Value investing is easily one of the most popular ways to find great stocks in any market environment. After all, who wouldn't want to find stocks that are either flying under the radar and are compelling buys, or offer up tantalizing discounts when compared to fair value?

One way to find these companies is by looking at several key metrics and financial ratios, many of which are crucial in the value stock selection process. Let's put Macy's, Inc.M stock into this equation and find out if it is a good choice for value-oriented investors right now, or if investors subscribing to this methodology should look elsewhere for top picks:

PE Ratio

A key metric that value investors always look at is the Price to Earnings Ratio, or PE for short. This shows us how much investors are willing to pay for each dollar of earnings in a given stock, and is easily one of the most popular financial ratios in the world. The best use of the PE ratio is to compare the stock's current PE ratio with: a) where this ratio has been in the past; b) how it compares to the average for the industry/sector; and c) how it compares to the market as a whole.

On this front, Macy's has a trailing twelve months PE ratio of 9.89, as you can see in the chart below:

This level actually compares pretty favorably with the market at large, as the PE for the S&P 500 stands at about 20.43. If we focus on the long-term PE trend, Macy's current PE level puts it well below its midpoint of 12.68 over the past five years. In fact, the current multiple stands closer to the lows for the stock, suggesting it to be a great entry point.

Further, the stock's PE also compares favorably with the Zacks classified Retail - Wholesale sector's trailing twelve months PE ratio, which stands at 24.97. At the very least, this indicates that the stock is relatively undervalued right now, compared to its peers.

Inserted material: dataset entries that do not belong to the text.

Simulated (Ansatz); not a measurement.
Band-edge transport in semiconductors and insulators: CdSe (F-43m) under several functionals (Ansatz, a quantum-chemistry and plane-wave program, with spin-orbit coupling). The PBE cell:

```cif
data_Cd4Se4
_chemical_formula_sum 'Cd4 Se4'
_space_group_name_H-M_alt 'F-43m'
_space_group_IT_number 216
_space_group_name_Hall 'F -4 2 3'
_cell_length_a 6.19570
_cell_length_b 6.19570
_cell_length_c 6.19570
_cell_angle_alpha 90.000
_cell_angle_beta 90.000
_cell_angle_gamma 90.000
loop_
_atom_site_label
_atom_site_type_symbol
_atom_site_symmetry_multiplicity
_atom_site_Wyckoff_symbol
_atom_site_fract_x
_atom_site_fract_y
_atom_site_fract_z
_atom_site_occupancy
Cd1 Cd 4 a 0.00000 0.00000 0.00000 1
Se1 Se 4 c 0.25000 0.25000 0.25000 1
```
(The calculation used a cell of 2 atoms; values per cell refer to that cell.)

We should also point out that Macy's has a forward PE ratio (price relative to this year's earnings) of just 8.94, so it is fair to say that a slightly more value-oriented path may be ahead for Macy's stock in the near term too.

P/S Ratio

Another key metric to note is the Price/Sales ratio. This approach compares a given stock's price to its total sales, where a lower reading is generally considered better. Some people like this metric more than other value-focused ones because it looks at sales, something that is far harder to manipulate with accounting tricks than earnings.

Right now, Macy's has a P/S ratio of about 0.37. This is significantly lower than the S&P 500 average, which comes in at 3.10 right now. Also, as we can see in the chart below, this is quite close to the lows for this stock in particular, over the past few years.

Thus, Macy's is in the lower end of its range in the time period from a P/S metric, suggesting some level of undervalued trading-at least compared to historical norms.

Broad Value Outlook

In aggregate, Macy's currently has a Zacks Value Style Score of 'A', putting it into the top 20% of all stocks we cover from this look. This makes Macy's a solid choice for value investors, and some of its other key metrics make this pretty clear too.

For example, the PEG ratio for Macy's is just 1.05, a level that is lower than the industry average of 1.25. The PEG ratio is a modified PE ratio that takes into account the stock's earnings growth rate. Clearly, M is a solid choice on the value front from multiple angles.

What About the Stock Overall?

While Macy's might be a good choice for value investors, there are plenty of other factors to consider before investing in this name. In particular, it is worth noting that the company has a Growth grade of 'A' and a Momentum score of 'D'. This gives M a Zacks VGM score-or its overarching fundamental grade-of 'A'. (You can read more about the Zacks Style Scores here >> )

Notably, the company's recent earnings estimates have been quite encouraging. The current quarter has seen two estimates go higher in the past thirty days compared to no downward revisions, while the full year estimate has seen three upward and one downward revision in the same time period.

This has had a meaningful impact on the consensus estimate, as the current quarter consensus estimate has risen by 12.9% in the past one month, while the full year estimate has jumped 7.4%. You can see the consensus estimate trend and recent price action for the stock in the chart below:

Macy's Inc Price and Consensus

Macy's Inc Price and Consensus | Macy's Inc Quote

However, owing to the macroeconomic headwinds looming over the retail sector, Macy's bullish trend has likely not yet been reflected in the stock, as we have just a Zacks Rank #3 (Hold), which indicates expectations of in-line performance in the near term. Nonetheless, the positive analyst sentiment indicates that the stock's prospects in the near term look good.

Bottom Line

Macy's is an inspired choice for value investors, as it is hard to beat its incredible lineup of statistics on this front. However, with a sluggish industry rank (Bottom 7% out of over 250 industries) and a Zacks Rank #3, it is hard to get too excited about this company overall. In fact, over the past two years, the Zacks classified Retail - Regional Departmental Stores industry has clearly underperformed the broader market, as you can see below:

Nonetheless, Macy's strategic growth initiatives and strong fundamentals hint at its solid future prospects. Thus, value investors might wait for the broader factors to turn favorable for this company name first, but once that happens, this stock could be a compelling pick.

Will You Make a Fortune on the Shift to Electric Cars?

Here's another stock idea to consider. Much like petroleum 150 years ago, lithium power may soon shake the world, creating millionaires and reshaping geo-politics. Soon electric vehicles (EVs) may be cheaper than gas guzzlers. Some are already reaching 265 miles on a single charge.

With battery prices plummeting and charging stations set to multiply, one company stands out as the #1 stock to buy according to Zacks research.

It's not the one you think.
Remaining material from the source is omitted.